The very same.
I think this isn’t quite right. The Obama/Biden admin likes the gayness but doesn’t like the power. The Trump admin likes the power but doesn’t like the gayness (quite as much, at least, in quite the same way). As Pastor Tim points out, the level of the shrieking could tell you that these are not the same thing.
Well, different times are different. In Carter’s era, Russia was governed by a totalizing, globalist ideology. Now which of the adversaries does “totalizing, globalist ideology” sound like?
Russia is basically destined to be a regional hegemon. Countries that live on her doorstep should seek to have decent relations with her. The only time in the last 300 or so years that Russia has not been a global hegemon is the period from about 1990-2010 when America kicked her repeatedly while she was down. (How did a policy of pure sticks and no carrots work out, in retrospect?) These memories are quite fresh in Russia. So perhaps Russia isn’t the only untrustworthy adversary in the game.

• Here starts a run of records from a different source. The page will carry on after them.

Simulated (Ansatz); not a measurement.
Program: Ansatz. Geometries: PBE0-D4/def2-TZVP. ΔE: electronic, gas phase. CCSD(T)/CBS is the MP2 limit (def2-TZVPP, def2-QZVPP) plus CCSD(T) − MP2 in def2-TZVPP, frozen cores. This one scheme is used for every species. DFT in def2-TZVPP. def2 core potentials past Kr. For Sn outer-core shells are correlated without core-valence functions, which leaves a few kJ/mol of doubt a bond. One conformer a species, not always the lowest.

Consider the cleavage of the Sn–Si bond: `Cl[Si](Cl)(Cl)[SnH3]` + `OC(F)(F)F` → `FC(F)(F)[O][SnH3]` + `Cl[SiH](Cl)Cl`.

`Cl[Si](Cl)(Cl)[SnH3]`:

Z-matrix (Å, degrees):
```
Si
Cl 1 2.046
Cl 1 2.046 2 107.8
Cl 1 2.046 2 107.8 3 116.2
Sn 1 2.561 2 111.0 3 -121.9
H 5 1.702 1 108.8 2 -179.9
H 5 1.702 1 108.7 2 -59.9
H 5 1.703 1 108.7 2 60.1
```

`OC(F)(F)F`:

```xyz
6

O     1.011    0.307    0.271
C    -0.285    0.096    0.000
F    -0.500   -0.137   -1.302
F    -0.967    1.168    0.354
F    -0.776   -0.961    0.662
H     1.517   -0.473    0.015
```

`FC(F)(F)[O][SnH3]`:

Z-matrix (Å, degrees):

I agree that there is some overlap between Trump’s Russia policy and Obama’s first and second term Russia policy. But there is one key difference: Strength. I think President Trump is likely correct that the Ukraine war would not have occurred on his watch. If it had, I think it’s likely that his early response would have been a lot like the Biden Admin’s: Arm the Ukrainians. The difference would have been that Trump would have done so with an eye to a negotiated settlement with as good a deal as the Ukrainians could have hoped for. Remember that there are credible reports that Russia and Ukraine were close to some sort of deal in the Spring of ‘22 that were scuttled by Boris Johnson, apparently at the behest of the Biden Admin.
This may depend on which war you’re referring to when you say “postwar.” The post-WWII order explicitly included regional hegemony—FDR and Churchill explicitly recognized a sphere of influence for the USSR in Eastern Europe. If you were Poland, that original causus belli? Sorry, not sorry.
And note the composition of the UN Security Council. It’s not just the USA.
The post-Cold War order was always bound to be unstable. We put Russia on her back foot for a couple of decades, but a continental empire like Russia was always going to regress to the mean at some point.
Imagine if the USA had lost the Cold War and the USSR had treated us like this. Maybe Mexico would have snuck into the Warsaw Pact, but we surely weren’t going to just sit there and let Canada join—or maybe a closer analogy, Texas!
Well, perhaps. Both Russia and China seem to have a lot of internal problems that would seem to me pose some limitations on their ambitions. Even the USSR was much weaker than it seemed for most of its post-WWII period.
But while the Uniparty has been fiddling in Ukraine, China has been building influence globally, including well within Monroe Doctrine places like Panama, Greenland and Canada. These seem like much more extreme threats to me personally than which Eastern European kleptocrat governs the Donbas. Squeezing on the balloon in the Donbas seems to have made it swell in other places much closer to where my children live.
Obviously enabling China’s rise over the last 30 years was an own goal from our leaders, but that can’t be undone at this point, only dealt with.